4 Mistakes Leaders Keep Making | Fierce

4 Mistakes Leaders Keep Making
This week’s Friday Resource comes from HBR and features four common mistakes that leaders continue to make.

Over the last half century, approaches to leadership have shifted and grown dramatically. Regardless, some areas (even with the most progressive and advanced training programs in place) continue to be problematic in organizations.

The most seasoned of leaders are prone to fall into certain traps, and these traps are often outside their awareness. The more aware leaders become of these behaviors, the more they will be able to mitigate their impact.

Per Robert H. Schaffer, HBR, here are the four main behavioral traps to be mindful of:

Behavior Trap 1: Failing to Set Proper Expectations

Everyone has seen senior managers announce major directional changes or new goals without spelling out credible plans for achieving them or specifying who’s accountable: for instance, “We are going to reduce the use of cash by 40% next year” or “We are going to cut train accidents significantly” or “We are going to shift focus from midmarket customers to the upper end during the next two years.” Such efforts go nowhere.

Behavior Trap 2: Excusing Subordinates from the Pursuit of Overall Goals

Every operating or staff manager is naturally preoccupied with the performance of her own unit. People with such singular focus tend to “delegate” responsibility for organization-wide performance upward to already overloaded senior managers, who often don’t push back.

Behavior Trap 3: Colluding with Staff Experts and Consultants

The work performed by internal staff experts and external consultants has multiplied by 20 to 40 times in the past five decades, and the scope of their activity has greatly expanded. But the vast majority of them still get senior management to go along with the same old flawed contract: They agree to deliver their “product” (such as a new system, organization structure, marketing plan, training program, or corporate strategy)—and even to implement it—but they don’t assume responsibility for outcomes. They imply that performance will improve but almost never include measurable gains as part of the deal.

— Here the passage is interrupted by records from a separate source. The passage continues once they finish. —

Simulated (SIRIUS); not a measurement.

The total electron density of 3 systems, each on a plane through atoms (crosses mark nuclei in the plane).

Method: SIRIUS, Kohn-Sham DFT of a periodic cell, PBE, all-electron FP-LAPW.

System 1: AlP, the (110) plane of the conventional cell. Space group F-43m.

Behavior Trap 4: Waiting While Associates Prepare, Prepare, Prepare

When senior managers challenge people to improve sales, accelerate turnaround, reduce costs, develop products faster, or make other needed improvements, the usual response is “Yes, but first we have to…” Finish the sentence: Train our people. Study the market. Replace a key player who retired. Launch the new system. Set up focus groups with some customers. Bring in Six Sigma. Make our culture more change oriented. And so forth.